Do a step by step approach.

1) Do they want to acquire 100% or only take a majority ?

Then you should go to see a lawyer to get the things right.

2) Ask how much they think your company is worth to them - to have an idea. I had a case in 2013 where we were estimated 10 and one of our competitors only wanted to give us 4. So the discussion stopped at that level. As you mention, they are actually a competitor so they should know how much your company is worth.

This should result in a document called : indication of interest (IOI).Buyer expresses interest in doing a deal by submitting this simple written offer, most often with a valuation range rather than a specific price.

3) Once you agree on this basic number (even if it can change afterwards), you can then get legal assistance to write a prelimenary statement. It depends of the country...

The legal steps (and documents) are :

-> Sign a confidentiality agreement

-> Send/review a confidential information memorandum (CIM).The CIM or deal book is the Seller’s bible and provides all the information (including company history, product descriptions, basic financials, customer info, and more) Buyer needs to determine whether to make an offer.

After that... it becomes a due dilligence procedure.

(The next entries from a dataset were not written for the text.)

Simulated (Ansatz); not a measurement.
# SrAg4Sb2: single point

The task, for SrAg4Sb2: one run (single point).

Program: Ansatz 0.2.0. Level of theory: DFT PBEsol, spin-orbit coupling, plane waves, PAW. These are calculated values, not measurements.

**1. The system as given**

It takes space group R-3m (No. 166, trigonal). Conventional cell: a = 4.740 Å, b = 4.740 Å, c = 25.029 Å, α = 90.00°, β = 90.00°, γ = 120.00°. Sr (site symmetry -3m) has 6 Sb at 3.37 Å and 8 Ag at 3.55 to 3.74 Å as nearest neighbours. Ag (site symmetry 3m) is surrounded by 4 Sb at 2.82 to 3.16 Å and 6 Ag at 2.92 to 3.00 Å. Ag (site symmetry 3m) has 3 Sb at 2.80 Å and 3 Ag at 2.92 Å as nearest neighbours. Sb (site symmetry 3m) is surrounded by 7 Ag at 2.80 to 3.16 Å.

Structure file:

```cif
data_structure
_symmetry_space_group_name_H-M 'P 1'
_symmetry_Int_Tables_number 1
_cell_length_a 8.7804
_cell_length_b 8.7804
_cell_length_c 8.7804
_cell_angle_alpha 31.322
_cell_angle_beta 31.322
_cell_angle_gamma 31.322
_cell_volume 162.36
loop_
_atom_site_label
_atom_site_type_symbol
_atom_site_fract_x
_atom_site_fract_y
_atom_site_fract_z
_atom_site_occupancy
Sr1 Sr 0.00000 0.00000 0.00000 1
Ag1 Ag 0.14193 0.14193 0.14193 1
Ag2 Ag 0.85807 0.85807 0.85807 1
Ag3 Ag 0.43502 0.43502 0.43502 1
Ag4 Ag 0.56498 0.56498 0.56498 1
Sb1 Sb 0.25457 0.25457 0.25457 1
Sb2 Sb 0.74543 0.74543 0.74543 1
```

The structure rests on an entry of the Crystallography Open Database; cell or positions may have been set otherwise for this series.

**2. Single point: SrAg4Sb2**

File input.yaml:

John Bilicki III Able to dramatically improve the entire landscape of the web with the right business connections.

February 2nd, 2017

If you need to ask these sort of questions then the answer very likely is no; you shouldn't disclose such information nor even consider it. You clearly do not have an aggressive aura about you though that does not imply you're not intelligent in your own context(s). More people than not are not worth your time so I would first spend more time about reading online about other people's unsolicited offers to buy their businesses and add the word scam. This will help you clue in to what flags you should be looking out for. If you are a bit more savvy and aggressive yourself then at the very least (presuming there are people more aggressive than you based solely on your post) agree that the offer might actually be legitimate you should require an NDA and possibly a non-compete contract. The non-disclosure agreement is obvious though if they're not willing to sign a non-compete (and some may agree to it as passively as possible yet hold off on actually signing it to see if they can gauge you for the information they're seeking) then kick them out and you must hold fast. If they want to buy your company and they are competitors they likely are willing to pay you more than you think (unless you over-value your entity). You might actually be in for a legitimate offer though you should be honest about the NDA and non-compete agreement. I'm not a lawyer though I can tell you're not as aggressive as others I've seen so you should be more cautious and hold your ground as that is what will either keep your business healthy and growing or your exit out if that is the path you choose.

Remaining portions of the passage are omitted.